HANOVER COUNTY, Va. -- As it is at practically every other high school across the country, the wrestling room at Patrick Henry High School is a bevy of activity during practice. Arms and legs flying in every direction, all hoping to better themselves individually for the sake of the entire team.
Two of the smallest competitors are also two of the most unlikely, that is, to everybody but themselves.
"It's just what I do. It's just my sport," Jordan Forsyth said.
Sara and Jordan Forsyth are the closest thing the Patriot program has to a legacy in wrestling. Introduced to wrestling at an early age, these two are half of the wrestling Forsyth sister who have all grown up in the sport.
"I think I fell in love with the feeling of, when I'm out there, it's just one-on-one with someone. It's just me and them. There's no excuses, there's no anything," Sara said.
"You did it all yourself but it's still a team sport. You still get the closeness of the team feeling but it's your individual win," Jordan said.
The Forsyths have stuck with wrestling even though opportunities to compete have been few and far between at times. In middle school, they almost never saw another girl on the opposing team and have wrestled against boys almost exclusively, that is, when the boys would actually compete against them.
"And then the guys that did were either complete jerks or... there was no in-between," Sara said.
"I don't think boys wrestle girls any differently than they do other guys," Jordan said.
But when they have wrestled against other girls, they have noticed a difference.
"Girls are just different wrestlers. They're more flexible and you have to wrestle completely differently," Sara said.
"It's a lot harder to pin a girl flat than it is a boy because of the flexibility in the hips and shoulders," Jordan said.
"You gotta be careful. Girls will throw you where guys tend to ease off the throws," Sara said.
"You think about how tough they are to grit it out. The sense of equality may not be there but they're forging their own equality," Coach Smith said.

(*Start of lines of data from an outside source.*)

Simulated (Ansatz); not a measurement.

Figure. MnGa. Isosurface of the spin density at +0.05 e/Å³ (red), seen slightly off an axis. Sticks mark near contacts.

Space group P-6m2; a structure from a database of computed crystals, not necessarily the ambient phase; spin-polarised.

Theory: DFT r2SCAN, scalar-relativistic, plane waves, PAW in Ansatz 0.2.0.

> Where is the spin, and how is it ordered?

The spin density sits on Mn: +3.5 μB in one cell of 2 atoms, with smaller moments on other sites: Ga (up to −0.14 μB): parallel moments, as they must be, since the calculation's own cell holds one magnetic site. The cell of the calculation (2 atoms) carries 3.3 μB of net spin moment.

Sara and Jordan have become something of a perfect example of how girls can succeed in what might be thought of as a male-exclusive sport. So much so that they were selected for a delegation to the U.S. Capitol earlier this year to lobby for girl's wrestling to be sanctioned nationwide as its own individual sport.
"It just hit me all at once. I'm literally making history right now. That was kinda cool," Sara said.
"I just realized how many people it takes to get something passed or something changed," Jordan said.
On that very day, the Virginia High School League announced they are sanctioning girls wrestling for the first time this year. It has opened up opportunities for more matches and to compete for their very own state title.
"Now they have opportunities. There's a separate schedule for them that I've been able to create. There's no limit to how many of those events I can get them into," Smith said.
"I was shocked and I was like, so what changes now? What do we have to do because obviously, they can't just snap their fingers and everything changes? We were like, what do we have to do to make sure this sport grows?" Sara said.
The sisters are doing it just by showing up every day and giving the sport that they love everything they have.
"They're absolutely perfect role models for what I want my daughter to get into eventually," Smith said.
"As long as you have the heart to do it, that's really all you need," Sara said.
"That's all it takes is heart to get into the sport," Jordan said.
Both Jordan and Sara can compete for state titles this year and because the girl's division adds a 100-pound weight class that the boys don't have, the two can compete and win without facing each other, something they don't like to do.
They will compete against each other in practice but according to Coach Smith, they love each other too much to have that much competition between them.